Thursday, July 07, 2005

The second time I found a wormsnake (Carphophis amoenus amoenus) under the famous black rubber mat was the first time I had tried going out at dawn.

I had started at the mind-blowing Menatico Ponds WMA. I’m not sure about the geological history of the place, but it looks like someone took the standard pine-oak woods of South Jersey and dug out ponds really close together with a giant icecream scoop. The sun hadn’t burned off all the mist yet, and I wandered around between these angelic little ponds on the ridges in between, marveling at the landscape and finding next to no herps. I caught a glimpse of a fence lizard (Sceloporus undulatus hyacinthinatus) on a stump and saw one toad smooshed on a dirt road.

I decided to try my favorite WMA before I headed home, and on the way there I saw one large black racer (Coluber constrictor constrictor) DOR, and two box turtles (Terrapene carolina carolina) alive on the road. The first one I saw being helped off the road by a very nice woman. The second one I thought was a rock, but I turned around and came back just to be sure. I dropped it a few yards off the road in the direction it was heading [When helping turtles across the road, always take them in the direction they’re moving. If you don’t they’ll turn around and try to cross again].

When I got to the WMA I tried the usual trash and debris. I found the big wormsnake under the famous black rubber mat, and then spent a lot of time trying to flush a really big green frog (Rana clamitans melatona) out from a puddle to get a picture of it. Usually these guys dive to the mud at the bottom and you can’t find them anymore. This one had chosen a relatively small puddle, so I squatted there with my hands in the mud, feeling around like a raccoon. I grabbed it several times, but holding onto a wet frog in mud is not easy. I bought a small net a month ago just for this kind of occasion, but did I remember to bring it? Anyhow, I gave up, found some large tadpoles in another very large puddle, and then decided to head back to the car.

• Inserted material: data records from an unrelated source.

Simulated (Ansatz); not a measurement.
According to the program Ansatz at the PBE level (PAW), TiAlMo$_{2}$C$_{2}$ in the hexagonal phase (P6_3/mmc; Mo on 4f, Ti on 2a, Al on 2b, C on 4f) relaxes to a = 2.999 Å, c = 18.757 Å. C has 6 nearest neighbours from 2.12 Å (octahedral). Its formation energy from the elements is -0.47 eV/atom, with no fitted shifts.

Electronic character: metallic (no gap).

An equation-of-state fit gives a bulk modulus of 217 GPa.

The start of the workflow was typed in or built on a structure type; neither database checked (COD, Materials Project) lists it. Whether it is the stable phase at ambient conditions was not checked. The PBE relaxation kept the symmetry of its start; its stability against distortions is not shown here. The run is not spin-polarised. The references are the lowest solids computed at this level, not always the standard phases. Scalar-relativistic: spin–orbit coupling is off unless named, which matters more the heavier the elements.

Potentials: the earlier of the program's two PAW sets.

I was cutting back on one of the dirt roads that runs between the woods and one of the fields when I spotted this gorgeous beast – a black ratsnake (Elaphe obsoleta obsoleta) –leisurely poking around some logs. I got my camera out and grabbed it by the tail as I took a couple of bad pictures. I got a much better more interesting series of shots when I let go and it climbed up a cherry tree. What a hunk of a snake. Most snakes get away from you in a panic, this one got away in no rush whatsoever, like it only wanted its privacy and didn’t feel like having its picture taken. I don’t know why a snake this beautiful wouldn’t want its picture taken, but I let it beat its dignified retreat up the tree.